Diegetic Cinematography

Dane DeHaan, playing Andrew, the film Chronicle's diegetic cinematographer; the sort of boom arm invisible to film characters.

Diegetic sound is the part of a film's score that the characters can hear. We understand scary music that accompanies a blond babysitter as she checks on a clamour in the basement is something we the audience can hear, but that she cannot. That sort of mood music is non-diegetic sound. If we see her dancing to a song on the radio on the other hand, we understand that the music is embedded within the fictional narrative. The film Chronicle is the latest Hollywood film to explore "diegetic cinematography."

In most films we the audience understand that everything we are seeing is non-diegetic vision. That the perspective we are shown is from an invisible point within the fictional universe we are watching. The actors are not supposed to acknowledge the camera, because the characters are not supposed to be able to see it. Conventional cinematography is God-like, their swinging boom shots and  gliding zooms are soundlessly invisible. As Manohla Dargis points out in her review of Chronicle the film builds on "the first-person perspective of 'The Blair Witch Project' and 'Cloverfield'” previously limited to jerky hand-held shots with actors looking into the lens to address the character/cinematographer.

The Blair Witch Project (1999); Cloverfield (2008)
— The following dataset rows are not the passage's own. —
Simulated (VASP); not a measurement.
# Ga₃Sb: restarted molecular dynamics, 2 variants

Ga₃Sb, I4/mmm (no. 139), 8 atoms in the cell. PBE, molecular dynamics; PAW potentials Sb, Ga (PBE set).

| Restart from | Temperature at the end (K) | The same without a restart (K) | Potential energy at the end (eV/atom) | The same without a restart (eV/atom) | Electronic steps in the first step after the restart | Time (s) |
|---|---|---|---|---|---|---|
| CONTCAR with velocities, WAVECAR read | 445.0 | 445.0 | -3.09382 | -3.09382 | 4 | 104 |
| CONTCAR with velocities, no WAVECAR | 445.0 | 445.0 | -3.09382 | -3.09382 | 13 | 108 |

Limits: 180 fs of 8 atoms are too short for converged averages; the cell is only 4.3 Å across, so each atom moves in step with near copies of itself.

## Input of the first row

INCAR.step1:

Dargis’ main criticism is that Chronicle lacks the "creepy-freaky" territory explored by Brian De Palma in his 1976 film Carrie. But this is less of a criticism of what Chronicle is, and rather just Dargis wishing it had been an entirely different film made by different filmmakers and aimed at a different audience. This is not a film that trades in "psycho-sexual terror" of the 70s. In an era of superhero films, however, it is the best superhero film I’ve ever seen. Unlike Carrie, which was made for a generation that grew up watching the Vietnam War unfold in one hour nightly episodes,  Chronicle was made by, and for, the generation who was sitting in home room when the World Trade Center was attacked. And more than the content, the way Chronicle was filmed reflects psycho-social terror of that experience.

Sissy Spacek, Carrie (1776); Michael B Jordan, Chronicle (2012)

Up until now the device of diegetic cinematography (to coin a phrase), has been anchored to one camera and whatever it happens to record, in whatever order it happens to be recorded. And for a short time we are given every reason to believe that that is what we can expect with Chronicle. Andrew who, as owner of the camera, is our first unit diegetic cinematographer, his cousin Matt, and their popular friend Steve, gain their God-like powers to move things with their minds (including, crucially, the camera) and transform the genre’s amateur-esque camera work into series of telekinetically driven steady-cam and boom shots. But even before trio of superboys stumble into a hole and come out with super powers, the filmmakers introduce us to a more important innovation then super-powered diegetic cinematography.

Casey (Ashley Hinshaw) recorded by Andrew’s POV; Matt (Alex Russell) texts while Casey’s camera records the action

As it turns out, POV in Chronicle isn’t anchored to Andrew’s camera, or whatever camera Andrew happens to be holding, but is instead within whatever camera, within the narrative, that happens to be focused on the action. Like Blair Witch and Cloverfield, our POV is still solidly diegetic. But unlike those earlier attempts, our POV is unconstrained; God-like. Like a conventional Hollywood film, our attention circles the narrative, skipping through time, past events we don’t need to see, but also occupying any camera within the narrative we require to witness the action we do need to see.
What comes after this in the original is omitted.